Founded in 514 BC, Suzhou has had a long and productive history. Local museums host abundant displays of its relics and many sites of historical interest exist. By 100 CE Suzhou was one of the ten largest cities on Earth, and by the early 19th century it was the world’s largest non-capital city.
Heaven has paradise; Earth has Suzhou and Hangzhou
Within the old center, Downtown Suzhou (Canglang, Pingjiang and part of Jinchang district) is completely surrounded by a large, rectangular canal known as the Hucheng River (Hucheng Hé), which is connected to China’s Grand Canal. Most of the major sights are within this area, about 6 by 3 km in size.
! To make sure you don’t get too lost, ask your hotel concierge to write out the name of your destinations, as well as how to get back. Make sure to add your own notes so you know what the translation is.
In 2015, both 800-year-old Pingjiang Road Historical Block (平江路, wiki, map) and 1,200-year-old Shantang Street Scenic Area (山塘街, wiki, map) were added to the list of China’s “National Historic and Cultural Streets”. (Historical streets in Jiangsu listed as national heritage / Top 10 Historical And Cultural Streets in China)
Pingjiang Road runs parallel to the Pingjiang River for 1.5 kilometers and is lined with homes and some teahouses. Shantang Street, over twice as long at 3.8 km, is described by the BBC as retaining “the alluring qualities of an old canal-side street: whitewashed buildings are completed by red-tasseled lanterns that swing softly in the breeze, adding to the charm of the river bank”.

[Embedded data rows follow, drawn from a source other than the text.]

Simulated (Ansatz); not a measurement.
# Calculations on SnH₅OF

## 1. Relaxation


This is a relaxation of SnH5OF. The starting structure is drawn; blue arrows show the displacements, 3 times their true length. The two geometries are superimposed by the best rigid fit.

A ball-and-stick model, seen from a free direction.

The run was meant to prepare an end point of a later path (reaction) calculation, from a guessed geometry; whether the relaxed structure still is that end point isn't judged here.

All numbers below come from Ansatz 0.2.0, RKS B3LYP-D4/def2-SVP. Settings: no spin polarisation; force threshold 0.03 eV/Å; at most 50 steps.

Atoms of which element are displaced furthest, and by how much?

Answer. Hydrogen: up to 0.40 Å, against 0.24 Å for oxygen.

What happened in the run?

Tiger Hill (wiki, map) is known for its natural environment and historical sites. The hill has been a tourist destination for hundreds, if not thousands, of years, as is evident from the poetry and calligraphy carved into rocks on the hill. The Song Dynasty poet, Su Shi said, “It is a lifelong pity if having visited Suzhou you did not visit Tiger Hill.”
Shiquan Street (十全街, map) is the main bar area downtown. A number of the bars on this street (not the ones listed above) are thinly-veiled fronts for the world’s oldest profession; numbers of very friendly young ladies sitting around the bar or standing in doorways.